She took a lot of the thoughts I attempted to convey and said them much more effectively — simply because she is there.
Getting back to weed issues, there will be a significant increase in wheat acreage this year. I am receiving a few weed control questions. One is whether or not a burn-down herbicide is needed when wheat is planted no-till.
There is often the misconception that a killing frost will solve all of the existing vegetation problems. Wheat is a winter crop and the weed problems are winter weeds. I always recommend a burn-down herbicide in no-till wheat.
The weed complex will often include ryegrass. Quite often a nice flush of ryegrass will be emerged at planting time. If you kill this flush, and plant into the undisturbed seedbed, you often have a big jump on the ryegrass problem.
You do not want to skimp on glyphosate rates with ryegrass. I always recommend a minimum of 3 pints of the 4 pound-per-gallon glyphosate or equivalent. When in doubt, I will increase that a pint.
In addition to ryegrass, a lot of what I term the winter junk weeds that are usually non-competitive in conventionally planted wheat can be very competitive in no-till wheat. That is because they are often emerged at planting and get the jump on the crop.
Unless the field is just “squeaky clean,” use a burn-down herbicide. That will assure you the crop will get an even start and later emerging problems will be much easier to deal with.

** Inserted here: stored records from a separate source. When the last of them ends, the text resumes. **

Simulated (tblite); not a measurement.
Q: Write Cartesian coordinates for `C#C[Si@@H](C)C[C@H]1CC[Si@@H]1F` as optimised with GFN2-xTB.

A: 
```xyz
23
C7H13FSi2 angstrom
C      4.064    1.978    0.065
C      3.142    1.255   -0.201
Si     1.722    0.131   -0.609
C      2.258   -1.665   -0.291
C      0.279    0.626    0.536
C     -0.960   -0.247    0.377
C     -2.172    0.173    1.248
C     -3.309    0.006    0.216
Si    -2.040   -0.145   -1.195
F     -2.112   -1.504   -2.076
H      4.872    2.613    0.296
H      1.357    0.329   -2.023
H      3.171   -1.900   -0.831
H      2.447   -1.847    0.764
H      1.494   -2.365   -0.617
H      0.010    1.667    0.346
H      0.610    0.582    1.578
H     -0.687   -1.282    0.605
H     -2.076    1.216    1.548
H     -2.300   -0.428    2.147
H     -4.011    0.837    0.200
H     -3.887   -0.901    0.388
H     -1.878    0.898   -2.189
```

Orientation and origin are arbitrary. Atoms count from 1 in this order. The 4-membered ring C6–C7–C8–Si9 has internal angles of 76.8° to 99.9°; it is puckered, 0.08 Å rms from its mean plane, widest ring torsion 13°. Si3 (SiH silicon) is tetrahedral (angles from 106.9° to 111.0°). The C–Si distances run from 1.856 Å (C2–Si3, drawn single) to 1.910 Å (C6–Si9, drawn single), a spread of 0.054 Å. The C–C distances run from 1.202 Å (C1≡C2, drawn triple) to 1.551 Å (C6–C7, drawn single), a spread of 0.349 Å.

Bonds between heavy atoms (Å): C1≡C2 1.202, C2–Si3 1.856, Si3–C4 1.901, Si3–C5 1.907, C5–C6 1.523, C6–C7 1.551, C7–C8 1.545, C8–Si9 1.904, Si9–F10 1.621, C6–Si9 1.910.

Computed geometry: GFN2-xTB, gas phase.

The must-kill weed in wheat is ryegrass and it has to be controlled while small. For non-resistant ryegrass, Hoelon, Osprey and Axial, a new herbicide, can all be effective.
Controlling resistant ryegrass is much more difficult. Your county agent should have some good information that Bob Scott, University of Arkansas weed scientist, has put together comparing herbicides for ryegrass control. I will also include some of his information in future articles.